On first impression and never having worked with Lua, this sounds like Guile with extra steps.
It’s mostly about having access to Lua ecosystem, also I’m personally a fan of Clojure style syntax. I find having literal syntax for maps, sets, and vectors in addition to lists, as well as stuff like destructuring, helps with readability.
I’m personally a fan of Clojure style syntax.
Me too, at least in theory. I’ve followed Clojure pretty closely for someone who’s yet to actually use it except as a toy.
I’ve been lucky to work with it more or less exclusively for over a decade now. At this point I don’t even want to touch anything else. :)
I’d like to work with Clojure, but I have a (perhaps irrational) dislike of the JVM, so I tend to keep an eye on Clojure dialects/descendants.
The JVM can be a bit of a resource hog, but it works well for stuff like web services which is what I mostly work on. That said, I highly recommend checking out babashka https://github.com/babashka/babashka
It’s a graal compiled Clojure runtime that has a small memory footprint and instant startup. I’ve been using it a lot for scripting, and making small web apps like dashboards and it’s been pretty nice, here’s an example https://lemmy.ml/post/15390028
There’s also some kind of experiment going on where a JVM runtime is preloaded with Clojure, and that JVM & runtime is somehow frozen, packaged and deployed as an executable, thus eliminating the very high Clojure startup cost. I don’t remember where I saw this, unfortunately.

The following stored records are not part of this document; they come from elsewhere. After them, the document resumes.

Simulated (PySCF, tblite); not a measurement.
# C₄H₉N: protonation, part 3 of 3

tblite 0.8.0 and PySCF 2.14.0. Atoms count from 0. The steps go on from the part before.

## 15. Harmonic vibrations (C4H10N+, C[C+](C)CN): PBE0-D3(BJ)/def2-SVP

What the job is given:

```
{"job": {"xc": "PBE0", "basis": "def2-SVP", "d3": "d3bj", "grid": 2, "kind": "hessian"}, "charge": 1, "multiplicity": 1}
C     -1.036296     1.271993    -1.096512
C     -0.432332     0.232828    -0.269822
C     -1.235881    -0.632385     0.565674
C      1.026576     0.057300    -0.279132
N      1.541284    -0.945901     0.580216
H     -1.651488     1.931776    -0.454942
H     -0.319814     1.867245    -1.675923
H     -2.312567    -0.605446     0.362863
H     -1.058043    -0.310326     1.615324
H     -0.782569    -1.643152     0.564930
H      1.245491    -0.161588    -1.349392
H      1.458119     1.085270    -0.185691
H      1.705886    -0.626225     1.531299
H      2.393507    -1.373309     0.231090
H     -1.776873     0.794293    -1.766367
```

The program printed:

Yeah, there’s been some work for speeding up clj running on the regular JVM, but I find it never really gets much interest. I think most people use clj for stuff like web services that are long running, and locally develop via the REPL so restarts aren’t common.
One project worth watching is Jank, it aims to be mostly compatible but running on LLVM, still not quite production ready, but seems to have some community funding and being developed pretty actively https://jank-lang.org/
I used fennel a lot back when I used to use the awesome window manager on X. Too bad awesome never made a Wayland version. That would have been… Awesome.